Given that Haitian leaders are prone to sign international treaties without reading their contents, it is quite possible that Haiti’s past and present leadership never read the Charter of the United Nations. Or, given their indifference to the welfare of the country and its people, these leaders simply failed to consider the plight of Haitian expatriates living in the Dominican Republic. Though the differences between the two nations that share the island of Hispaniola predated the founding of the UN (1945), the organization could nonetheless be used to arbitrate some disputes that clearly violate the international laws, which it has been entrusted to uphold.
For the last 5 decades, the Dominican Republic (DR) has been at the forefront of the destabilization of Haiti by harboring terrorists and other dubious characters that intended to cause mayhem or destroy the constitutional order existing in its western neighbor. Periodically, the DR government rounds up thousands of Haitians, even those whose families have resided in that country for generations (Arrayanos), and illegally dumps them on the other side of its border. The most insulting aspect of this inhumane policy is that these Arrayanos are considered stateless citizens in the country of their birth (DR) while not having any connection to Haiti, their parents’ country of origins. Yet, the color of their skin is enough for successive DR governments to categorize them as Haitians who ought to be living on the other side of the DR border and that is Haiti.
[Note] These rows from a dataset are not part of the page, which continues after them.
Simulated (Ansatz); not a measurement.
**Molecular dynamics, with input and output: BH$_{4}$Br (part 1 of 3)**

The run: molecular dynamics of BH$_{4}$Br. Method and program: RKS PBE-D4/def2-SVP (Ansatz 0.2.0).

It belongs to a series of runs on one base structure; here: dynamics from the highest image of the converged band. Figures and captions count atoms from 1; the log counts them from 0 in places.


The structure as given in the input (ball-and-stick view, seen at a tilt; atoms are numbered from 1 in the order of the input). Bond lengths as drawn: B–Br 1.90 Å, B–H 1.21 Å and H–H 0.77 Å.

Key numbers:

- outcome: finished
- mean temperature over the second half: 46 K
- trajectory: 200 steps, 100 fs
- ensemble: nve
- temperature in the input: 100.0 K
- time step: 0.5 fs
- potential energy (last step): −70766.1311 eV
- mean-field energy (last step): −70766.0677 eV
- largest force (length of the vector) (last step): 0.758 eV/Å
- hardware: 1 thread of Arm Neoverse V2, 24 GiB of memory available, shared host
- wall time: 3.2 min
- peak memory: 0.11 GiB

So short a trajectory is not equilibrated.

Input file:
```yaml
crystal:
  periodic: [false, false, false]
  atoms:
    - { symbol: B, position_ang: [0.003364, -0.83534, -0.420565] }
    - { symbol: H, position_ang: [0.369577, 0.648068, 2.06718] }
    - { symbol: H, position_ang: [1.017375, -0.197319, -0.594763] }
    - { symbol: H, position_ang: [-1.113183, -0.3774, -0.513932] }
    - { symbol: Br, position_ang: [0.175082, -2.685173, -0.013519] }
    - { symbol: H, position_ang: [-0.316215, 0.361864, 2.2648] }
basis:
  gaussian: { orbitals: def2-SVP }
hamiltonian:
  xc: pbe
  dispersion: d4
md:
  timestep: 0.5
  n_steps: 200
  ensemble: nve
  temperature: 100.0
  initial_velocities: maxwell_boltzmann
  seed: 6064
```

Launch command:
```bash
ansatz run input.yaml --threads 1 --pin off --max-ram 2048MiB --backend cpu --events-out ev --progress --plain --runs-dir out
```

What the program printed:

On January 26, 2010, the DR amended its constitution to specifically deal with the issue of the Arrayanos whose existence within the country’s border is a threat to the nation’s twisted aspiration to live in a Haitian-free DR. The legislation redefines Dominican nationality and denies citizenship to children born on Dominican soil to immigrant parents residing illegally (read Haitians) in the country. Though a comprehensive study by the CUNY Dominican Studies Institute established that 90% of the DR population has West African ancestry, these aspiring Caucasians steadfastly believe the presence of the Arrayanos will Africanize their country and deny them their rightful or, at the very least, an honorary place within the Caucasian world. The DR current president, Leonel Fernandez, unmistakably a Dominican of African ancestry, is one of them.
Pandering to the Neo-Duartianos, a self-hatred group that refuses to acknowledge the DR racial identity and consistently blames the Arrayanos and Haitian migrants for the Africanization of their country, Leonel Fernandez, through his anti-Haitianismo policies, proves no better than his lighter skinned predecessors. Self-hatred does not justify violating international laws ratified by the DR. The Arrayanos, by their numbers, (they comprise 5-15% of the DR population) ought to be recognized as a persecuted minority needing UN protection under international laws. To that end, the Haitian government should file a complaint before the relevant UN authorities calling on the DR to cease and desist from persecuting ethnic Haitians living in that country. Or, given that Haiti is an occupied country (2004-?) and its government currently hampered in its ability to speak or act on behalf of persecuted ethnic Haitians abroad, the UN should take the initiative of pressuring the DR to abide by the international conventions pertaining to the right and protection of minorities.
The 1929 Borno-Vasquez accord delimiting the present border between Haiti and the DR, which already claimed thousands of innocent Haitian lives, needs to be revisited in order to avert a catastrophe of biblical proportion in the region. Long term strategic considerations and “a responsibility to protect” a persecuted minority demand a UN arbitration of the thorny dispute. The UN involvement will no doubt preserve peace and stability in the Caribbean region, given that the Arrayanos, as a persecuted minority, have an inalienable right to protect and defend their existence by any means they see fit. The Haitian Diaspora, albeit dysfunctional, will see to it that they receive moral, political and material support to that end.
Twenty-two months ago, I wrote an article on the subject (Haiti and DR relations in perspectives) and, true to form, received a scathing rebuke from a Mr. Nessimo Valdez, a Neo-Duartiano, who accused me of anti-Dominicanism, when my evidence was and is still rooted in verifiable historical facts. Unable to refute the irrefutable, Mr. Valdez launched into a tirade that included comparing Jean-Jacques Dessalines (1758-1806), the founding father of Haiti, with Adolf Hitler (1889-1945); questioning the existence of Haiti as a nation and pledging to, one day, hold people like me accountable for promoting anti-Dominican hatred. This mass hysteria (anti-haitianismo) in the DR, the result of misplaced or conscious racial mis-identification, must not be ignored. It could induce another genocide, like the one unleashed by Rafael L. Trujillo in 1937, seeing that the Neo-Duartianos are emphatic about living in the DR-free Haitian.
Once a nation allows itself to be victimized, the most it would get from the perpetrator is empty promises or an apology. Although Haiti has been victimized throughout its existence, she never received an apology from its tormentors, which explains the Neo-Duartianos’ astonishing claim that the 1937 genocide never happened. The international community, through its actions (destabilization and occupation of Haiti) and inaction (silence over the disenfranchising of the Arrayanos) is acting as the enabler of the Neo-Duartianos’ abnormal aspirations. The Holocaust started with the Germans’ falsely blaming the Jews for their torments. Right in the middle of the Caribbean Sea, history is being repeated.